My dear friend the Mad Dog did a stretch at everyone’s favorite auto-funded, unaccountable bureaucracy, and feels somewhat protective of this recent governmental metastasis. He demonstrated his filial pride this morning on Facebook, offering a link to a Consumerist article on recent goings on.
I’m glad he did, as I found it some of the funnier stuff I’ve read lately. Behold the first paragraph:
Many bank accounts, and almost all credit cards, wireless services, private student loans, and payday loans contain clauses in their contracts that strip consumers of their right to sue these companies, and their right to join others in a class action, effectively allowing businesses to sidestep the legal system. While lawmakers in Congress debate the issue, and the U.S. Supreme Court has repeatedly given its approval to these practices, the Consumer Financial Protection Bureau is making good on its pledge to restore consumers’ constitutional right to having their day in court.

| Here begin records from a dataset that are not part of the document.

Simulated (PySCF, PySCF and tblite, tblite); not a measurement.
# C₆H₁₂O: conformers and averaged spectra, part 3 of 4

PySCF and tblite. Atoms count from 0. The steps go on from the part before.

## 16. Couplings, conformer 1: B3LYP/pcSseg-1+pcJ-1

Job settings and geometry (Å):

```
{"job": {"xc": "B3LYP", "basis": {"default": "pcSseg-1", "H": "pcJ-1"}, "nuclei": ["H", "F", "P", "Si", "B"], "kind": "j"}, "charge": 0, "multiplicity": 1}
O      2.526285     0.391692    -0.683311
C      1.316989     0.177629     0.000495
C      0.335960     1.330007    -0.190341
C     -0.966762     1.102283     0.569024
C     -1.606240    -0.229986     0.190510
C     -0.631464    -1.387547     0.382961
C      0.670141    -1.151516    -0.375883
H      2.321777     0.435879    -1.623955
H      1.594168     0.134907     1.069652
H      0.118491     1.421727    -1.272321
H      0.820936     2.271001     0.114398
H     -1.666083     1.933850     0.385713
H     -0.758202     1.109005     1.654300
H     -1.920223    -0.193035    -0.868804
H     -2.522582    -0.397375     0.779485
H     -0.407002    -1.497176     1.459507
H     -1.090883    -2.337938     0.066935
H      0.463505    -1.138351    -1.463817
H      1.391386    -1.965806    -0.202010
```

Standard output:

So let’s see… when businesses “effectively[…] sidestep the legal system” (with the approval of the Supreme Court and with at worst the benign neglect of Congress), that’s a bad thing. But when a bunch of unelected bureaucrats decide to contravene that and circumvent the process by which changes are supposed to occur, huzzahs all around.
Yes, we know that your eyes glaze over when you read the words “mandatory binding arbitration,” and that’s exactly what companies that use these clauses want — for consumers to be so bored by legalese and fine print that they just shrug and sign away their rights without knowing it.
No need to worry about anyone’s eyes glazing over when the CFPB acts, though. Their rules are even less likely to be read by Joe or Jane Consumer, unless said consumer happens to love reading the Federal Register, which is known for crystalline prose.
Now whether or not you happen to like the idea of forced arbitration as a means of settling disputes with financial service providers, the fact remains that there was already a system in place to deal with this potential problem. (There’s also the fact that no one is forced to sign unread contracts with banks, but for the sake of argument, we’ll proceed from the Mad Dog’s apparent position that consumers are utterly devoid of things like agency and personal responsibility.) Congress has chosen not to deal with the issue. The Supreme Court has chosen to let the issue remain. However, the CFPB, in its divine and august wisdom, has arrogated to itself the ability to take the law into its own hands and go after an unpopular opponent. This is vigilantism with the fig leaf of Dodd-Frank.
Might I suggest a new spokesmascot for the Bureau?
By the way, Mad Dog — that isn’t a compliment.